British American Tobacco Plc to pay more than $635 Million in North Korea sanctions case

According to a U.S. court document and a company statement on Tuesday, British American Tobacco Plc agreed to pay more than $635 million to American authorities after a subsidiary admitted to charges that it conspired to break bank fraud laws and violate U.S. sanctions by selling tobacco products to North Korea.

According to the corporation and the Justice Department, cigarette sales to the isolated Communist country at the centre of the settlement announced on Tuesday occurred between 2007 and 2017. Various U.S. sanctions are against North Korea to prevent funding for its nuclear and ballistic missile program.

Dunhill and Lucky Strike cigarettes are produced by BAT (LON:BATS), the second-largest tobacco company in the world.

According to the group’s annual report for 2019, it has operations in several countries subject to different sanctions, including Iran and Cuba, and those operations expose the company to the potential of “significant financial costs.”

British American Tobacco (NYSE:BTI) said in a statement that the company and the Justice Department had reached a deferred prosecution deal, and one of its indirect companies in Singapore had admitted guilt.

It also reached a civil settlement with the Office of Foreign Assets Control of the U.S. Treasury Department. The total amount made to U.S. authorities for the three cases is $635.2 million.

In a statement, the company’s CEO Jack Bowles stated, “We deeply regret the misconduct arising from historical business activities that led to these settlements, and acknowledge that we fell short of the highest standards rightly expected of us.”

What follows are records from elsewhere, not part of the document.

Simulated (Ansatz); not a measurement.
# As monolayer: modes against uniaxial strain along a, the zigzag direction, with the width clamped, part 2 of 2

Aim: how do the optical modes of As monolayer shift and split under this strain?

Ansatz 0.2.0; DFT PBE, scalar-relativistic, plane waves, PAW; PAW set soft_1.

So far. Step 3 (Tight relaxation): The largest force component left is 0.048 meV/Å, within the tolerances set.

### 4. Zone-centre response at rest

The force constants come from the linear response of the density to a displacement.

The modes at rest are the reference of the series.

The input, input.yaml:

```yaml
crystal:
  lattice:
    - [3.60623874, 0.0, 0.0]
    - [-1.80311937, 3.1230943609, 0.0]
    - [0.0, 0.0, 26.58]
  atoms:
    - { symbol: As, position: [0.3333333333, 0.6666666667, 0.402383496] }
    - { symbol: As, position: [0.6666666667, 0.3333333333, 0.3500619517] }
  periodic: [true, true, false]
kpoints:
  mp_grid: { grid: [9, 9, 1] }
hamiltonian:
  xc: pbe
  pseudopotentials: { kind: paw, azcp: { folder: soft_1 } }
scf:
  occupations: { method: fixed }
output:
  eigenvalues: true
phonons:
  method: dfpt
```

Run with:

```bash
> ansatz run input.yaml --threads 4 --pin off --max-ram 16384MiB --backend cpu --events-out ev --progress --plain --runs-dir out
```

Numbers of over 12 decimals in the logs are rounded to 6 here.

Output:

The Justice Department claimed in a court filing that the business also planned to deceive financial institutions to induce them to handle transactions on behalf of North Korean organisations.

Kim Jong Un, the leader of North Korea, is a well-known chain smoker who is frequently captured holding a cigarette in official images. In May of last year, Russia and China blocked a U.S. request to the UN Security Council to forbid the export of tobacco and synthetic tobacco to North Korea.